The coalition has stood by its promise for those who have worked hard all their lives, Pensions Minister Steve Webb has said.
Mr Webb said the government would honour its "triple guarantee commitment" to increase the basic state pension by the greater of earnings, prices, or 2.5%.
In a statement to the Commons on the uprating of benefits on 6 December 2012, he told MPs the new weekly rate for a single person would be £110.15 in 2013, up by £2.70 a week.
"This means that the basic state pension is forecast to be almost 18% of average earnings, a higher share of average earnings than at any time in the last 20 years."
Labour welcomed increases to the state pension but derided the chancellor's autumn statement, delivered the day before, as a "budget for unemployment".
Chancellor George Osborne announced that most working age benefits, such as Jobseekers Allowance and child benefit, will go up by 1%, less than the rate of inflation, for the next three years.
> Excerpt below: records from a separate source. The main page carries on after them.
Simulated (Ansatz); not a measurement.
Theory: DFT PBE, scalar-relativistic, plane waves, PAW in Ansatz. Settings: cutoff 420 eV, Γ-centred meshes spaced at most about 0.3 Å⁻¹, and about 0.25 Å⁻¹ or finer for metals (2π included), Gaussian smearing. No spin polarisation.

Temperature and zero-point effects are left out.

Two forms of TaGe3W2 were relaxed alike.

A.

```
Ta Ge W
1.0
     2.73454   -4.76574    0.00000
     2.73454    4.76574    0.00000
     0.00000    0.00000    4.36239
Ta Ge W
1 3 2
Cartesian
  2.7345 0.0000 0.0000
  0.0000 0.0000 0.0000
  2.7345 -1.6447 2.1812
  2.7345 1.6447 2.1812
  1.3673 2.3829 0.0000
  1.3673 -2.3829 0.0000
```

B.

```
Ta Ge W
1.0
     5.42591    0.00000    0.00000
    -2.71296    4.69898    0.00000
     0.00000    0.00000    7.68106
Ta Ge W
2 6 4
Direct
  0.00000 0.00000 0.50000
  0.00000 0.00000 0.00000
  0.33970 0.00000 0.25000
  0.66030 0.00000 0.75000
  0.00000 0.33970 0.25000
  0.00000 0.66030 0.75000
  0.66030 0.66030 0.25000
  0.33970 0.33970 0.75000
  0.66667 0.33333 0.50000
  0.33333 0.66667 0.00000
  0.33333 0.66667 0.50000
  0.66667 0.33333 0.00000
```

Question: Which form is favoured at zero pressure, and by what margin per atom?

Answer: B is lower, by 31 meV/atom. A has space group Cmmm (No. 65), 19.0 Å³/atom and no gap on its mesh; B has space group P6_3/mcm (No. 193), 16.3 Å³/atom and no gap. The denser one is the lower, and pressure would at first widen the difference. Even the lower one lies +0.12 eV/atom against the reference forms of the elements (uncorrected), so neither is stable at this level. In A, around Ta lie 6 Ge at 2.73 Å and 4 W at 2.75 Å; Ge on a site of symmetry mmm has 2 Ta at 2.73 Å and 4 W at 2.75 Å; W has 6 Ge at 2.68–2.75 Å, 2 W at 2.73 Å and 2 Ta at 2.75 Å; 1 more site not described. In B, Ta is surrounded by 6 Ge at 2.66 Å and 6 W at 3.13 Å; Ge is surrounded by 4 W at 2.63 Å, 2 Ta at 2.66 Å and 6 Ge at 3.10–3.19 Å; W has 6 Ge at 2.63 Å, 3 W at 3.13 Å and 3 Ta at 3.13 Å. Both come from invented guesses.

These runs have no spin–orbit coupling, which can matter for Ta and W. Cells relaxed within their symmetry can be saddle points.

Mr Webb said: "Even in the face of a challenging economic situation and the need to find savings to rebalance our economy, we have still managed to provide a 1% increase to help support those not in work."
But shadow work and pensions secretary Liam Byrne claimed the bulk of the cuts would affect working households.
"The entirety of the balance is from tax credits, maternity allowance, maternity pay, sick pay, housing benefits - all of which of course are claimed by working people.
"These are the strivers and battlers the prime minister promised to defend at this party conference and they are the people paying the price for this government's failure."
Mr Webb challenged Mr Byrne to say whether Labour would support the changes or vote against them.
"We get a lot of fury and a lot of sound, but when it comes to the crunch he goes and abstains," the minister said.